To the plaintiff insurance company's petition the defendant widow of the insured filed an amended answer and cross-petition in which she alleged two defenses and asked a judgment for the amount of the policy. The first defense is that the plaintiff company's action is barred by a provision in the policy to the effect that the policy shall be incontestable after two years from its date of issue except for nonpayment of a premium. The second defense is that the plaintiff company failed to furnish the insured, as a part of the policy, a copy of the application for reinstatement and that hence it is estopped to deny the truth of such application.

To the defendant's answer and cross-petition the plaintiff filed a reply.

On the issue of incontestability the trial court held in favor of the plaintiff. However, the issue of estoppel was determined in favor of the defendant widow, and a judgment was rendered in her favor for the full amount of the policy.

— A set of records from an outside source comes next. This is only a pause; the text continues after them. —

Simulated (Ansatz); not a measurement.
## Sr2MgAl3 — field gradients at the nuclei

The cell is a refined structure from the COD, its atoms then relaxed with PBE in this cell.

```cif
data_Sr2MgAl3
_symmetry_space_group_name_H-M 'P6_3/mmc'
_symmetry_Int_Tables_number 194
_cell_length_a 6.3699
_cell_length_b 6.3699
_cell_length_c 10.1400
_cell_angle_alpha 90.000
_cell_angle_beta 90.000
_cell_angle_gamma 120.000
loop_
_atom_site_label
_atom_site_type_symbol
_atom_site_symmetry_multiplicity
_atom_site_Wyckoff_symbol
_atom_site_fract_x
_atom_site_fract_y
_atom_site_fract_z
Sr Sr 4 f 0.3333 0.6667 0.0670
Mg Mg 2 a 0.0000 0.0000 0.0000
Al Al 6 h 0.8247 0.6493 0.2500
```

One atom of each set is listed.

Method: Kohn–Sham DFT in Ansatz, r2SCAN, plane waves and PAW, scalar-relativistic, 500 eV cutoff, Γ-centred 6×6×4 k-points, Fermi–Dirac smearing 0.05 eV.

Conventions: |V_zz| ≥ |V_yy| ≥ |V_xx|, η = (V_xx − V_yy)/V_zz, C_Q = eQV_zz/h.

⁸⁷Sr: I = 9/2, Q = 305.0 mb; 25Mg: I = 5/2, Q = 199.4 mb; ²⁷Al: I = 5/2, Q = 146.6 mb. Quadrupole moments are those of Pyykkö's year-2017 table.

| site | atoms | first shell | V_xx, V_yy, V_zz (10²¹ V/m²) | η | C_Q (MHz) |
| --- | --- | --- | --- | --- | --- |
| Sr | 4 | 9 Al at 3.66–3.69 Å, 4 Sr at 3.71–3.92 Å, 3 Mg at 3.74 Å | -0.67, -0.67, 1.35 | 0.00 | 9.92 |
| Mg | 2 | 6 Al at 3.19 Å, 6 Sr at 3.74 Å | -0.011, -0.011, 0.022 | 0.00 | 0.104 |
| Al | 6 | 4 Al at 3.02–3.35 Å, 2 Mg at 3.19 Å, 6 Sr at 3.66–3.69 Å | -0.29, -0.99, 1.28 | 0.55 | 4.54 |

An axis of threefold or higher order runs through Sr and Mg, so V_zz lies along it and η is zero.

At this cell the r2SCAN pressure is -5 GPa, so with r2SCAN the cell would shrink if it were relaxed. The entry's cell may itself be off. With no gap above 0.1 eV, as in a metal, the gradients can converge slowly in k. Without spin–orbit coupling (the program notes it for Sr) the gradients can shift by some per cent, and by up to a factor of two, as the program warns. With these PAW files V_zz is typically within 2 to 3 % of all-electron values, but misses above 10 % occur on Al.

On an appeal to the Court of Appeals on questions of law, the judgment of the Court of Common Pleas was affirmed.

The cause is in this court for a review by reason of the allowance of the plaintiff company's motion to certify the record.

Messrs. Marble Vordenberg and Mr. Edward A. Burke, for appellant.

Mr. Joseph A. Segal, Mr. Reuven J. Katz and Messrs. Paxton Seasongood, for appellee.


This court is of the view that the lower courts were correct in holding that the failure of the plaintiff company to furnish the insured a copy of the application for reinstatement estopped the company from denying the truth of the application.

Section 9389, General Code (Section 3911.04, Revised Code), reads as follows:

"Every company doing business in this state shall return with, and as part of any policy issued by it, to any person taking such policy, a full and complete copy of each application or other document held by it which is intended in any manner to affect the force or validity of such policy. A company which neglects so to do, so long as it is in default for such copy, shall be estopped from denying the truth of any such application or other document. In case such company neglects for 30 days after demand made therefor, to furnish such copies, it shall be forever barred from setting up as a defense to any suit on the policy, any incorrectness or want of truth of such application or other document."

The plaintiff company contends that these statutory provisions apply alone to the original application for the policy and not to the application for reinstatement. However, that is not the comprehensive language of the statute. Not only must the company furnish a complete copy of "each" application but also of any "other document" affecting the force or validity of a policy. It is not the province of the courts to read into this sweeping language a limitation that "each" means merely some applications or the original application.

While, of course, the terms of the particular statutes are controlling, it is commented generally in 44 Corpus Juris Secundum, 1074, Section 268, that such a statute "is applicable, not only to an application for the original policy, but also to an application for the restoration or revival of a policy which has lapsed for the nonpayment of premiums, and to an application for the renewal of a policy."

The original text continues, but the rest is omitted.